The United States closed its embassy at the weekend and flew its remaining staff out of the country. France said it did not plan to close its diplomatic mission, but has been arranging evacuations for French and other foreign citizens.

A French government aircraft carrying 187 people fleeing the fighting arrived in Paris yesterday. Another 180 Belgians also flew out of Kinshasa. Some 350 Lebanese, most of them women and children, arrived at Beirut airport. About a hundred other foreigners flew to South Africa. An unknown number of foreign nationals crossed the Congo River by ferry to Brazzaville, capital of the neighbouring Congo Republic.

The government of President Laurent Kabila announced that it was securing bases in the east of the former Zaire to attack the rebel forces, apparently composed of ethnic Tutsis backed by the Tutsi-led state of Rwanda.

The President himself, however, has almost certainly joined the exodus from the capital. The latest reports said he was now in the southern city of Lubumbashi, a stronghold from his own days as a rebel leader before he overthrew President Mobutu Sese Seko in May last year.

Rebel leaders at a rally of 4,000 supporters in the eastern town of Bukavu at the weekend declared they were heading towards Kinshasa. "Kabila should quit power, or we will capture him alive." one of the rebel commanders was quoted as saying. The rebels said their forces were now only 95 miles east of Kinshasa.

Foreigners fleeing the capital dismissed government claims of repelling the rebels' advance. "Kabila's forces are very nervous," Arnold Roeder, a German, said at a South African air base at Pretoria. "It looks like the rebels have a great chance to take over Kinshasa. Kabila's forces look weak."

The rebel advance has created a climate of hysterical suspicion in Kinshasa, aggravated by newspaper and radio reports accusing France and the US of engaging in a sinister plot to destabilise the country and reimpose colonial rule in the former Belgian possession. Student demonstrators at the weekend waved anti-American placards and some vented their fury by attacking foreigners in the streets.
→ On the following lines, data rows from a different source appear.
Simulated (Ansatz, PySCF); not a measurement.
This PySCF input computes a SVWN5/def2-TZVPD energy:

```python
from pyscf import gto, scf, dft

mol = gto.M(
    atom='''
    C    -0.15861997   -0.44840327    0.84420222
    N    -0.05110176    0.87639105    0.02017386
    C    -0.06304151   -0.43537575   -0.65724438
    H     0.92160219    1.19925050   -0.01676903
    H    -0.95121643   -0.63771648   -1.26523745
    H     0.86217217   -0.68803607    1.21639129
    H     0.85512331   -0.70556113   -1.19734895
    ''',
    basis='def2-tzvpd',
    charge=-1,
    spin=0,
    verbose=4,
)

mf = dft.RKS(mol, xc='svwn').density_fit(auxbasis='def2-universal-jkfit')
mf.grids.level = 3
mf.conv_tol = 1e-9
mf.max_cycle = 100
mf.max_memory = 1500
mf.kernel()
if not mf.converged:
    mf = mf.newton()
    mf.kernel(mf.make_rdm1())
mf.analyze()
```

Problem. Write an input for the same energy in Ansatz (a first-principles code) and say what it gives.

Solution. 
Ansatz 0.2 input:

The uprising in the east of the Democratic Republic of Congo is linked to the genocide perpetrated against neighbouring Rwanda's Tutsi minority by the Hutus in 1994. The slaughter brought a Tutsi-led government to power in Rwanda, which has proved militantly determined to strike at its Hutu enemies both in and outside the country.

Mr Kabila was brought to power in Kinshasa with Tutsi support, from Rwanda and from Tutsis in the east of Congo. A year on he has grievously disappointed his former backers, partly through his failure to halt continuing Hutu incursions into Rwanda. Now the Tutsis seem determined - and able - to remove him.